Great Paul. One more question.
I just purchased four NGK Iridium plugs, DR8EIX 6681 for the wing.
Since these are supposed to be a direct replacement for the
originals, I assume they are resistor plugs and will work with
your system? At 7 bucks apiece, I hope I can use them.
Thanks Paul.

(I bought these after my brother installed them in his Sportster
and noticed an IMMEDIATE cure for a persistent low end hesitation)
 
You have R listed, so that would indicate they are in fact resistor plugs. NGK also makes non resistors so watch for the "R". They are great sparkplugs.
Go ahead and use them ;)

Watch the gap though when using our ignition. We ran a Corvette with them and gap was supposed to be .060" while we recommend .028-.032" as a starting point.
The theory is a wide gap gives a greater surface area of "spark" and will burn more efficiently. That is true to a point, and most emissions are created at idle, but at higher rpm and higher load, ignitions struggle to create enough voltage to still jump that large gap.
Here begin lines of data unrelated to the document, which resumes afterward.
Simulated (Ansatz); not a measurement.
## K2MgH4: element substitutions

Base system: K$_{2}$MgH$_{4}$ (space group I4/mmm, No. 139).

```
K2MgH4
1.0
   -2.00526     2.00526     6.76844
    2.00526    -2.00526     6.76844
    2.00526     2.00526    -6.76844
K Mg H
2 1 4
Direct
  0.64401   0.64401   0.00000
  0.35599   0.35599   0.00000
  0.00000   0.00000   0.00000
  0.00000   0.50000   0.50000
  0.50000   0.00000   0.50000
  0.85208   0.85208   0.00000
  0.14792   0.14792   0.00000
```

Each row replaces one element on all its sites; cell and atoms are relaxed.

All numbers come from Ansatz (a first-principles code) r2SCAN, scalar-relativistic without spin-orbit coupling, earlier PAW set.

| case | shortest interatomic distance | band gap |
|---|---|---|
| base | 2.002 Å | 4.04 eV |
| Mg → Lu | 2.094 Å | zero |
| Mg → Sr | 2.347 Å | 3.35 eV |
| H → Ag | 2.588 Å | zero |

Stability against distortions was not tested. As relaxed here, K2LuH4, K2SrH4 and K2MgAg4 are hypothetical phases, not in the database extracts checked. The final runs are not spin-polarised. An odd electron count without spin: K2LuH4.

We don't need excessive plug gap because the ignition creates three full length sparks. If the first doesnt burn it all (and it wont), we have a second and third opportunity to burn off the rest of your fuel before it dumps into your exhaust as wasted energy.
 
Quickly reviewing the posts I see the slabghost states the stock coil is 3Ω but I see no mention of any of the other coils ohms. A 3Ω Coil (primary) draws 4 Amps at 12 Volts - a 0.7Ω coil would draw over 17 Amps. I most of the automotive coils are .7 or lower in ohmage and not designed for a Kettering type system. Yes ballast resistors can be used but the voltage drop with that amount of current means HEAT and lots of it. Normally 4.5Ω for points, 3Ω for transistor and saturation controlled, 1.5 for 6 volt systems and .7 for for current controlled (high current, cheap to make) late model cars and bikes. With all that a question for Paul, I may have missed it but what is the ohmage of your Quad coil.
 
I am here because I have a chance to buy my brother in laws 1981 GL1100 that has set for 5 years and has many electrical issues. I am self employed having an automotive electrical and 3d design background. Just finished a mold for a waste water sampler company in the area, repair marionettes and sign ASL. This topic seemed interesting lots of questions and few answers, most of it has very simple answers. Besides, I need to post 5 times to get to the manuals.
 
[url=https://www.classicgoldwings.com/forum/viewtopic.php?p=86890#p86890:2rswxu41 said:
C5Performance » Fri Jun 28, 2013 8:45 am[/url]":2rswxu41]Our coils are 3 ohm so any electronic ignition can use them. I've also used them for a Honda Benley 6 volt bike with stock points.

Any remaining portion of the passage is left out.